Question

$\int_{0}^{\frac{\pi}{2}}\frac{1}{1+\cot^{4}x}dx=$

• A. $\frac{\pi}{2}$
• B. $\frac{\pi}{4}$
• C. $\pi$
• D. $\frac{\pi}{8}$
• E. $2\pi$

Hint:

Integration Tip: Any definite integral of the form $\int_0^{\pi/2} \frac{1}{1+\tan^n x} dx$ or $\int_0^{\pi/2} \frac{1}{1+\cot^n x} dx$ will ALWAYS evaluate to exactly $\frac{\pi}{4}$, regardless of what the power $n$ is!

Answer 1

The Correct Option is B

Concept:
A powerful property of definite integrals is $\int_0^a f(x)dx = \int_0^a f(a-x)dx$. By applying this to trigonometric functions, we can often add the original integral to the transformed integral to cancel out complex denominators perfectly.

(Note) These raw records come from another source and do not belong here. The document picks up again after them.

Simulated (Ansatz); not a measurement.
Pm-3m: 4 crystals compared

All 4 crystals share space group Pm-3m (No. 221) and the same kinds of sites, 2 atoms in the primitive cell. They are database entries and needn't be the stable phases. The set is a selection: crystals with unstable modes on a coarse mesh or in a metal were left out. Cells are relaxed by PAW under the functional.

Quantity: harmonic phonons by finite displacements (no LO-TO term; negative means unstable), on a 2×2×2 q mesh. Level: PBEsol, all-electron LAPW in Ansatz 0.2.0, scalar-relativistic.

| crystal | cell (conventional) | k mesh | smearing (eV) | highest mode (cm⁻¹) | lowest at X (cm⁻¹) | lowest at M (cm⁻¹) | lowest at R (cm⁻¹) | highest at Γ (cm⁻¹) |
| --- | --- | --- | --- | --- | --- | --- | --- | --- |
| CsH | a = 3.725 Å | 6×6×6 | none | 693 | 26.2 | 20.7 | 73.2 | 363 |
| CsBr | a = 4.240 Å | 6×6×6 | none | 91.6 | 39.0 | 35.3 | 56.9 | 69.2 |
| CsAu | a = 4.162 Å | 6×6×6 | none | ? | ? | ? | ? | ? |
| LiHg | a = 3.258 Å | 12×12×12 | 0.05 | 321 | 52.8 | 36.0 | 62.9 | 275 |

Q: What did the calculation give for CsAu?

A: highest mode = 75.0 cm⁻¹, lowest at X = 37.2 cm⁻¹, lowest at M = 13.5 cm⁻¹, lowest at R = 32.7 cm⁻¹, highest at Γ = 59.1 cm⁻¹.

Step 1: Define the initial integral.
Let the given integral be $I$: $$I = \int_{0}^{\frac{\pi}{2}} \frac{1}{1+\cot^{4}x} dx$$

Step 2: Apply the definite integral property.
Substitute $x$ with $(\frac{\pi}{2} - x)$: $$I = \int_{0}^{\frac{\pi}{2}} \frac{1}{1+\cot^{4}(\frac{\pi}{2}-x)} dx$$

Step 3: Use trigonometric identities.
Since $\cot(\frac{\pi}{2} - x) = \tan x$, the integral becomes: $$I = \int_{0}^{\frac{\pi}{2}} \frac{1}{1+\tan^{4}x} dx$$ Rewrite $\tan^4 x$ as $\frac{1}{\cot^4 x}$ to find a common denominator: $$I = \int_{0}^{\frac{\pi}{2}} \frac{1}{1+\frac{1}{\cot^{4}x}} dx = \int_{0}^{\frac{\pi}{2}} \frac{\cot^{4}x}{\cot^{4}x+1} dx$$

Step 4: Add the two equations for I.
Add the original integral from Step 1 to the new integral from
Step 3: $$I + I = \int_{0}^{\frac{\pi}{2}} \frac{1}{1+\cot^{4}x} dx + \int_{0}^{\frac{\pi}{2}} \frac{\cot^{4}x}{1+\cot^{4}x} dx$$ $$2I = \int_{0}^{\frac{\pi}{2}} \frac{1+\cot^{4}x}{1+\cot^{4}x} dx$$

Step 5: Evaluate the simplified integral.
The integrand simplifies entirely to 1: $$2I = \int_{0}^{\frac{\pi}{2}} 1 dx$$ $$2I = [x]_{0}^{\frac{\pi}{2}} = \frac{\pi}{2} - 0$$ Divide by 2 to solve for $I$: $$I = \frac{\pi}{4}$$ Hence the correct answer is (B) $\frac{\pi{4}$}.